In a direct attack on Starbucks and shopping-loving mothers across the United States, Target is closing nine of its retail stores. During pumpkin spice season, no less!
I jest, though it’s true that Target’s typical shopper is a millennial mother. Access to fall decor aside, it should be deeply troubling to us all that the retail giant is partially pulling out of several major cities, making affordable grocery, clothes, and household goods shopping more difficult for those who need it.
The stores being shuttered are in New York City, San Francisco, Portland, and Seattle — all deep blue cities that have refused to do much of anything at all about rising crime and illegal immigration.
“We cannot continue operating these stores because theft and organized retail crime are threatening the safety of our team and guests, and contributing to unsustainable business performance,” Target said in a statement released Tuesday. “We know that our stores serve an important role in their communities, but we can only be successful if the working and shopping environment is safe for all.”

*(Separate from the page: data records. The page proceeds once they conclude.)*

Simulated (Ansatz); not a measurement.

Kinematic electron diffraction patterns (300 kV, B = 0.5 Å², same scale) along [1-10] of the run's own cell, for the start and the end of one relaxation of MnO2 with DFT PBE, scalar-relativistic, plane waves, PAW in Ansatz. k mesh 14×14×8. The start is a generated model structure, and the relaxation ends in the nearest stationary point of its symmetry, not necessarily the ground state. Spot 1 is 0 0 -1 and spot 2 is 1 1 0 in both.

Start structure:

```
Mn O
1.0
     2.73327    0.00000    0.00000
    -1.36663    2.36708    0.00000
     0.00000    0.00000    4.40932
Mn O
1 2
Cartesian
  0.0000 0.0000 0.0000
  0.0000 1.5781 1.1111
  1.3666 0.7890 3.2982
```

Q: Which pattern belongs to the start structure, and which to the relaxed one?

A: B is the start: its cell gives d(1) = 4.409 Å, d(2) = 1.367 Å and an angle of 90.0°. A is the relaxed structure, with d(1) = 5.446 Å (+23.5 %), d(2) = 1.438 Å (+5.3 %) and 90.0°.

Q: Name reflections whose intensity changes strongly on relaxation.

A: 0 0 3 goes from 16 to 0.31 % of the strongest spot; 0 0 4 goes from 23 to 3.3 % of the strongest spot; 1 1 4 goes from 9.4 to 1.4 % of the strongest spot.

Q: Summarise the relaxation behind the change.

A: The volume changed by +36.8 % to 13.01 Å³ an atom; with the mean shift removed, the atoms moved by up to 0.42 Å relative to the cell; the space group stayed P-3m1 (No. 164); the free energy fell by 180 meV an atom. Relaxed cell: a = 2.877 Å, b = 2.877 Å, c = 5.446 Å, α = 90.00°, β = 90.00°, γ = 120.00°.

After Target partnered with a Satanism-promoting transgender designer and pushed bikini bottoms marketed toward transgender women for its Pride collection earlier this year, the retail giant lost 5.4% in revenue. So, there may now be a temptation to gloat as it closes a whopping nine stores, but Target’s move is just another example of how rising crime makes life worse for everyday people.
It’s not limited to Target either. “Home Depot, Target, Lowe’s, Dollar Tree, Dick’s Sporting Goods and Ulta are among those that flagged shrink — the depletion of inventory caused by something other than sales — during their second-quarter earnings calls,” the Washington Post reported earlier this month.
A regional grocery chain just announced that one Washington, D.C., location will no longer stock certain name-brand items and will have an employee checking receipts at the door; earlier this year, Walmart closed half of its Chicago stores.
Videos of shoppers rushing a Walgreens and stealing high-dollar items inevitably receive support from socialists online (e.g., ”They’re just stealing bread to support their families!” or “Corporations deserve it”). These misdeeds may seem minor to denizens of Whole Foods, but they are driving companies to close their locations that wrestle with crime and don’t bring in sufficient revenue. When another Target location closes, it’s not CEO Brian Cornell who feels the sting but lower- and middle-class shoppers who just lost another location to buy bread.